This week, we’re talking about joy. Sometimes joy is difficult for me. In high school, I named my pet hamster “Joy” because I felt that God wanted me to develop more joy in my life.

Photo by Steve C (flickr.com)

Well, that hamster was pretty much the most senseless animal I’ve ever met. She had no sense of direction and walked aimlessly off of tables when you took her out of her cage. I lost interest in her pretty quickly. I continued to feed her and clean out her cage out of a sense of duty. But I wasn’t all that upset when her time came.

Perhaps it’s silly to compare “joy” to my pet hamster, but I do sometimes feel that way about joy in my life. I maintain it out of a sense of duty. When someone else is around, I put on my happy face and pretend to be companionable. Meanwhile, inside, if I’m really honest, I don’t feel much joy. I’m just going through the motions, and when my joy dies altogether, I’m not that sorry to see it go.

Sometimes I think I enjoy feeling depressed more than I enjoy being joyful. Maybe it’s the culture we’re living in – one that glorifies drama and conflict, but writes off peace and happiness as unattainable or simply boring. Maybe I let the world’s cynicism get to me.

Can you relate with that at all? Do you find yourself feeling content to be sad, angry, or depressed? Do you find yourself annoyed or turned off by “joyful” people?
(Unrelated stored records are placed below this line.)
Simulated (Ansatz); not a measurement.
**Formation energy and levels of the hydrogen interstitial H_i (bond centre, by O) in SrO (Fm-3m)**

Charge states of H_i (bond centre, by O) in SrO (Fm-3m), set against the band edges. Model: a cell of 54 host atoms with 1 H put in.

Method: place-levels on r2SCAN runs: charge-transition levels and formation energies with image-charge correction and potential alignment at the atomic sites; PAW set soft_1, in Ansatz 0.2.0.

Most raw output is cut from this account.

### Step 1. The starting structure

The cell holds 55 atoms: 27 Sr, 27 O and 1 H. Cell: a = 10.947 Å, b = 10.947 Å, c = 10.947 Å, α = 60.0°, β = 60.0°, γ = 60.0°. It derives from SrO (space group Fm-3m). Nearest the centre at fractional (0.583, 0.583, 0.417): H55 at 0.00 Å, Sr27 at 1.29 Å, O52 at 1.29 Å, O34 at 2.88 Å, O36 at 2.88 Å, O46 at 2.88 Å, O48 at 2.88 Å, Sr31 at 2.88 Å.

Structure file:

I’m not saying that it’s a terrible sin to be unhappy, but I do think that when we slow down and think upon what kind of a God we serve, we should be discontented with long-term sadness. Even thinking upon sin shouldn’t leave us in a state of depression for long. At the end of every sad story in our lives, there is Good News.

And that is worth being excited about. So join with me today in stirring up some joy. Let’s remember His benefits and rejoice in all that He has done, is doing, and will do in our lives.